April 22, 2006

I hate to say I told you so...

Well, not really. But while the recent spate of immigration protests hasn't managed to push any coherent policy much closer to reality, the demonstrations are seemingly succeeding in one regard: freaking out and mobilizing the opposition.
"The size and magnitude of the demonstrations had some kind of backfire effect," said John McLaughlin, a Republican pollster who said he was working for 26 House members and seven senators seeking re-election. "The Republicans that are tough on immigration are doing well right now."
Immigration protestors are also debating whether to stage another walkout of work and school to demonstrate immigrants' economic and social power.
Cardinal Roger Mahony of Los Angeles issued a statement opposing the boycott, saying, "Personally, I believe that we can make May 1 a win-win day here in Southern California: go to work, go to school and then join thousands of us at a major rally afterwards."
Well, now there you go–stick it to the system, but only after regular business hours.

This is quite the catch-22 for our disgruntled friends: Stage a protest by walking out of your jobs, you could just get fired like a bunch of you did the last time, inconvenience and piss off a bunch of bystanders who possess no ability to affect your desired change and present yourselves to everyone else as a big, ranting pack of illegal ingrates making irrational demands and waving foreign flags to make your status as outsiders as salient as possible so more people will write off your message or decide to actively oppose it. Stage a protest after work, you probably won't get fired, but you'll still do all those other things, plus make yourselves look spineless and insincere for not willing to risk making a consequential statement.

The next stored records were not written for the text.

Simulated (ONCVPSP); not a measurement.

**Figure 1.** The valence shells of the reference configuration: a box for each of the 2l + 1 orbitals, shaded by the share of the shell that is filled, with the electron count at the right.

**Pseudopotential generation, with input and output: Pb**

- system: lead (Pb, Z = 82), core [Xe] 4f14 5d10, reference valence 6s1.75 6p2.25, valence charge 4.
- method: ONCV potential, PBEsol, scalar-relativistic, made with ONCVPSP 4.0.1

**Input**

Like it or not, protest, like just about every form of political action, is rarely as simple and direct as the chanting points it must necessarily be reduced to.

Take this op-ed piece by Paul Kane in Thursday's New York Times, arguing that to work out a peaceful solution to the issue of a nuclear-armed Iran, the United States should reinstante a military draft of the nation's young people–of both sexes–with no deferments or exemptions. This, he argues, would send a strong message to the world that America is serious about preventing Iran from building up a nuclear arsenal, and would finally force Americans to make some sacrifices in the "war on terror." Oh yes, and Bush has "little political capital at home to lose at this stage," so now is the perfect time for him to terrify the rest of the world with another show of reckless cowboy military might, thereby taming Iran into peaceful pre-emptive disarmament.

Unfortunately, there are just a few small problems with that logic. Namely, there is no way in hell an exemption-free draft would ever get passed in this country to fight some ethereal "war on terror" on another questionable front. Any lawmaker who even talked about it would not merely commit political suicide, but probably earn himself a political Darwin Award to boot. And if by some miracle such a thing came to pass and the privileged were drafted into uniform, President Bush would stage a teary public confession of every minor misstep he has ever made, renounce Christianity and stop talking like a phony Texas dolt before that army would never see combat.

If any serious policy discussion about reinvigorating the selective service started up, the protest that would blast from every constituency in this country would only serve to make the nation appear less united and less committed to stopping Iran by any means necessary. While protesting against military action by opposing a draft, demonstrations would once again backfire by revealing U.S. threats as toothless and giving Iran incentive to shut down any remaining channels for productive diplomacy and escalate, leaving the military options as the only ones remaining on the proverbial table. It would also drive presidential and Congressional approval down to subterranean depths, making Bush even more desperate to salvage his precious legacy and lawmakers more desperate to secure their re-elections by making another dramatic show of strategic and catastrophic air-power force against this oh-so-convenient new threat.

Suck though it may, to get anything accomplished in contemporary national politics, you can't just shout your righteous cries to the wind and ignore all else to avoid contamination–you need to pay attention to the other side's positions and players and interests if you are to have any hope of figuring out who you should be targeting with your complaints and how to appeal to them successfully.

However fresh or visionary your ideas, they can't bring about any change when you ignore the political reality in which they must necessarily be embedded–not any positive change, at any rate.

And just as an aside, should I be on the Pulitzer Prize committee or what? Congratulations to The New York Times’ Nicholas Kristof on winning this year’s award for commentary. (And better luck next year to the ever insightful, inspiring and true humanitarian that is David Brooks.)